Mr Kgatle’s petition was lodged without any indication that there would be
another
application dealing with the Pretoria claims. There was no reason why
the two petitions should not have been brought together.
As the two cases were
identical the only sensible procedure would have been to have one test case at
that stage of the proceedings.
If for some quirk the parties decided that there
should be two test cases to determine the fate of several identical matters,
they
should have lodged them together and drawn attention to this. They were
lodged without any reference to the extraordinary fact that
two identical cases
were being processed as a test for other identical cases. I would suggest that
the fault for the unfortunate
result in this case lies with the manner in which
the petitions were drafted and lodged and not with the procedure adopted in the
SCA. I would emphasise that if each of the petitions had mentioned that a
similar application was being brought in the other, the
Acting Chief Justice and
the judges in each panel would have been alerted to the fact that the two
applications should have been
considered together by the same
panel.
[22] In his dissenting judgment at para 43, Ncgobo J
states:
“I am not satisfied that it was unreasonable, in the absence of other publicly stated procedure which suggests otherwise, to have assumed that both petitions would first go to the Chief Justice who will thereafter allocate them as required by the Supreme Court Act.”
I would point
out that this case was not made by the applicant, either in his application to
this Court or in argument. I would add
that if Ngcobo J is suggesting that the
Chief Justice reads or is obliged to read all petitions for leave to appeal
before allocating
them to panels of two judges, I respectfully disagree. There
are a very substantial number of such petitions each year and it is
unlikely
that it would be possible for them all to be read and considered by the Chief
Justice. In any event this Court cannot make
such an assumption without
inviting the SCA to inform it of the procedure which is adopted. I must
emphasise that in this case neither
the system of allocation of petitions in the
SCA, nor the manner in which it was applied in this case was under attack and it
would
be inappropriate to say more about it.
[23] If there is merit in
the argument of the applicant, it would follow that the respondent would also
have cause for complaint.
Whilst it was the successful party in the case
against the applicant, it failed in the case against Mr Kgatle. Its case for
having
the order in the Kgatle case set aside would be no less compelling than
that of the applicant in having the order in his case disturbed.
This
illustrates, in my opinion, the fallacy in the attempt by the applicant to
attack the order made in his case by reference to
a later order made in
another.
[24] In my opinion, the proper interpretation of the provision
in section 9(1) that everyone has “the right to equal protection
and
benefit of the law”, cannot mean that where a final court of appeal
properly exercises a discretion, such exercise may
be subject to attack under
section 9(1). It is clear that the provision means that all persons in a
similar position must be afforded
the same right to access the courts and to the
same fair and just procedures with regard to such access. In this case both the
applicant
and Mr Kgatle had the right to petition the SCA and to have their
applications heard in the ordinary course. Those rights were duly
exercised by
both of them. I therefore respectfully disagree with Ngcobo J that the right to
equal protection requires equality of
outcome in matters where judicial
discretion is
exercised.2[5]
[25] I do not
wish to be understood as holding that section 9(1) should necessarily be
confined to matters of procedure and not substance.

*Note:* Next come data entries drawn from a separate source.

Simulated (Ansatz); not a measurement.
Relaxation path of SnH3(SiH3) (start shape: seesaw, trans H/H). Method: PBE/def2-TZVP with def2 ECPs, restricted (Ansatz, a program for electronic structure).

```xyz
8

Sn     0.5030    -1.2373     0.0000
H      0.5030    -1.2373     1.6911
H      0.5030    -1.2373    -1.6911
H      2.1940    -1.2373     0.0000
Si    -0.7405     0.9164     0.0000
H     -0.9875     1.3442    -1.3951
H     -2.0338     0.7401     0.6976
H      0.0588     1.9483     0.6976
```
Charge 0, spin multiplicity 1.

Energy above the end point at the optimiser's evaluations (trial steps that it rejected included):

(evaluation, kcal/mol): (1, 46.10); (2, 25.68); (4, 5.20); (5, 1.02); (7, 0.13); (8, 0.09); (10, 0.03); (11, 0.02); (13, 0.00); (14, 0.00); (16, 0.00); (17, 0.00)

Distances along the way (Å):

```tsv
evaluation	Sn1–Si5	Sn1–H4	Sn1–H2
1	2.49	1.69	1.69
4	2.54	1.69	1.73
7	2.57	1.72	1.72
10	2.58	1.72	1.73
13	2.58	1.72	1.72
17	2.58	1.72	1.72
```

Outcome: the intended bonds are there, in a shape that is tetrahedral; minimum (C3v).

The facts of this case are
highly unusual if not unique. They relate to the exercise of a discretion by
judges who it is not suggested
acted otherwise than in good faith. It is in
these circumstances that I have come to the conclusion that section 9(1) of the
Constitution
has not been violated in this case.
[26] For the foregoing
reasons, the application falls to be dismissed with costs. In my opinion this
is not a case of such complexity
as to justify the losing party being obliged to
pay the costs of two counsel.
[27] Before concluding I feel obliged to
draw attention to the unsatisfactory and slovenly manner in which the record was
prepared
by the applicant’s attorney. The index is inaccurate and
confusing and the record is replete with the duplication of documents.
This is
not the manner in which appeal records should be placed before this or any other
appellate court.
The Order
[28] The application is dismissed
with costs.
Chaskalson CJ, Langa DCJ, Ackermann J, Kriegler J,
O’Regan J, Du Plessis AJ and Skweyiya AJ concur in the judgment of
Goldstone
J.
NGCOBO J:
[29] The SCA has given two conflicting
orders in two matters involving identical facts and points of law. These orders
were given
within a space of 24 hours of each other. Both involved applications
for leave to appeal against orders of the High Court granting
summary judgment.
In the one case the SCA refused leave to appeal on 20 August 2001 and, in the
other case, it granted leave to
appeal the following day, that is, on 21 August
2001. The case that is before us is Appeal case number 259/2001 where leave to
appeal
was refused and in which Mr Van der Walt, the applicant herein, was the
applicant. Mr Kgatle was the applicant in the other case,
Appeal case number
276/2001 which will be referred to as the Kgatle case. That case is not before
us.
[30] Once the results in these two cases were known to the
applicant’s attorney, who happens to be the attorney in the Kgatle
case as
well, he addressed a letter to the Acting Chief Justice in which he drew
attention to the two conflicting orders. He added
that “we are at a loss
as to how the matter should be approached.” The response from the Acting
Chief Justice was this:
“Thank you for your fax of 31 August 2001 in connection with these applications. Unfortunately nothing can be done to change the result. The Waltnick application[1] was referred to two judges who granted it and the Kgatle application to two others who refused it and, in terms of s 21(3)(d) of the Supreme Court Act, both judgments are final.
I am nevertheless grateful to you for drawing my attention to what has happened. The system which we use in the allocation of application for leave to appeal was designed to avoid results like these but, like most other systems, it is not infallible.”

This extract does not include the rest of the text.